A Federal High Court in Lagos Friday held that President Muhammadu Buhari dismissed Mrs. Rita Ofili-Ajumogobia as a judicial officer on November 7, 2018.
Justice Mohammed Rilwan Aikawa held that, thus, Ofili-Ajumogobia cannot – by claiming that she is a judge – stall her trial for alleged money laundering.
The charge was brought against her by the Economic and Financial Crimes Commission (EFCC),
Justice Aikawa stated this while dismissing Ofili-Ajumogobia’s preliminary objection challenging her trial as well as the court’s jurisdiction to try her.
The judge read out the President’s memo of November 7, 2018, approving Ofili-Ajumogobia’s dismissal from the Bench as recommended by the National Judicial Council (NJC).
He said: “The president has approved the recommendation of NJC and has therefore approved the dismissal of the 1st defendant/applicant.
“In my view, the first defendant (Ofili-Ajumogobia) has been dismissed as a judicial officer.
“In the light of this, she can stand trial as she is no longer a judicial officer.
“The application lacks merit and is accordingly dismissed” the judge held.
Earlier in the ruling, the judge disagreed with the argument of the first defendant’s counsel that the exhibit marked ‘Restricted’ is a private document.
He held that the document exhibit EFCC 02, though marked ‘Restricted’ but bearing the coat of arm of Federal Republic of Nigeria qualified it as a public document.
“An official letter from the President of the Federal Republic of Nigeria, the Chief Justice of Nigeria is a public document,” Justice Aikawa said.
Referring to the trial of the defendants at the Ikeja High Court of Lagos State, Justice Aikawa said in that judgement, the case was only struck out.
“The defendants in that trial were not discharged and acquitted.

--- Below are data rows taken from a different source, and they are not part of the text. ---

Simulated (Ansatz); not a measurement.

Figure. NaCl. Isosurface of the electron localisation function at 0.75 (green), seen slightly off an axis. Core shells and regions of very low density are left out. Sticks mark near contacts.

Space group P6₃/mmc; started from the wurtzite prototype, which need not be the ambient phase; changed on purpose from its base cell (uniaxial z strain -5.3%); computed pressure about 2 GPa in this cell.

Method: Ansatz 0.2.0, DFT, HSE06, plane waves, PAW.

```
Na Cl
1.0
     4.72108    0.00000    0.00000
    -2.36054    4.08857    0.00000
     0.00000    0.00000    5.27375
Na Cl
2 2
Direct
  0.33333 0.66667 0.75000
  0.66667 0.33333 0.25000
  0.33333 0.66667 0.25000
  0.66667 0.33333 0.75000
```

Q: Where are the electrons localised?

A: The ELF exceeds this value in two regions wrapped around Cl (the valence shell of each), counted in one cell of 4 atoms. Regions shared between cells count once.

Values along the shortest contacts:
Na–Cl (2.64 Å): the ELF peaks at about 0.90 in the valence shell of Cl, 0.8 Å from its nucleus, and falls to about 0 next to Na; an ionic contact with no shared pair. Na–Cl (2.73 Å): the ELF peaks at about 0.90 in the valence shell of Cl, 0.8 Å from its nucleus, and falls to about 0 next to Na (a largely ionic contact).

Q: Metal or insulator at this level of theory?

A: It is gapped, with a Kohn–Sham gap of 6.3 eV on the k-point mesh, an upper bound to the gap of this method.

He held that they could therefore be re-arraigned before another court if the prosecution wishes to reopen the case.
On issue of the matter in the Appeal Court, the judge said provisions of ACJA had not rendered trial in the matter invalid.
Consequently, the court rejected Obla’s first prayer.
It also refused the second leg of the application.
In conclusion, Justice Aikawa held: “The trial of the two defendants will go together. I therefore refuse the second application.
After the ruling, prosecution counsel Rotimi Oyedepo made an oral application for accelarated hearing of the matter. He prayed for a date for commencement of trial.
After conferring with the defence counsel comprising Mr F.O. Dawodu (SAN), for first defendant, Chief Ifedayo Adedipe (SAN) and Ferdinand Orbih (SAN), for 2nd defendant, a date was agreed on.
Justice Aikawa then adjourned the matter to October 24 and 25 for commencement of trial.
The EFCC charged Ofili-Ajumogobia and a Senior Advocate of NIGERIA (SAN) Godwin Obla, on 18 counts bordering on Conspiracy, Unlawful Enrichment, retention of Crime Proceeds and Money Laundering.
They pleaded not guilty and were each admitted to bail in the sum of N10 million with two sureties in like sum.
The defendants were first brought before an Ikeja division of the High Court of Lagos State which struck out the charge on jurisdictional grounds.
The EFCC then preferred same charges against them at the Federal High Court.
In the charge, EFCC alleged that the defendants conspired on May 21, 2014, to indirectly conceal different sums of money, in the Diamond Bank account of Nigel & Colive Ltd, a company alleged to be operated by Ajumogobia.
They were further alleged to have conspired to retain in same account, the sum of N500 million, which they both reasonably ought to have known formed part of proceeds of unlawful acts of unlawful enrichment.
Specifically, Ajumogobia was alleged to have on different dates in 2014, retained sums of monies like: N5million, 150,000 dollars, 20,000 dollars, 30,000 dollars, 50,000 dollars, and 55,000 dollars in the Diamond bank account of Nigel and Colive.
Besides, the Commission also accused Ajumogobia of indirectly concealing the sum of N12million in the same account, and making false statement to the EFCC that the money was payment for sale of a landed property.
The alleged offences contravene the provisions of Sections 15 (2) (a) and 18 (a) of the Money Laundering Prohibition Act.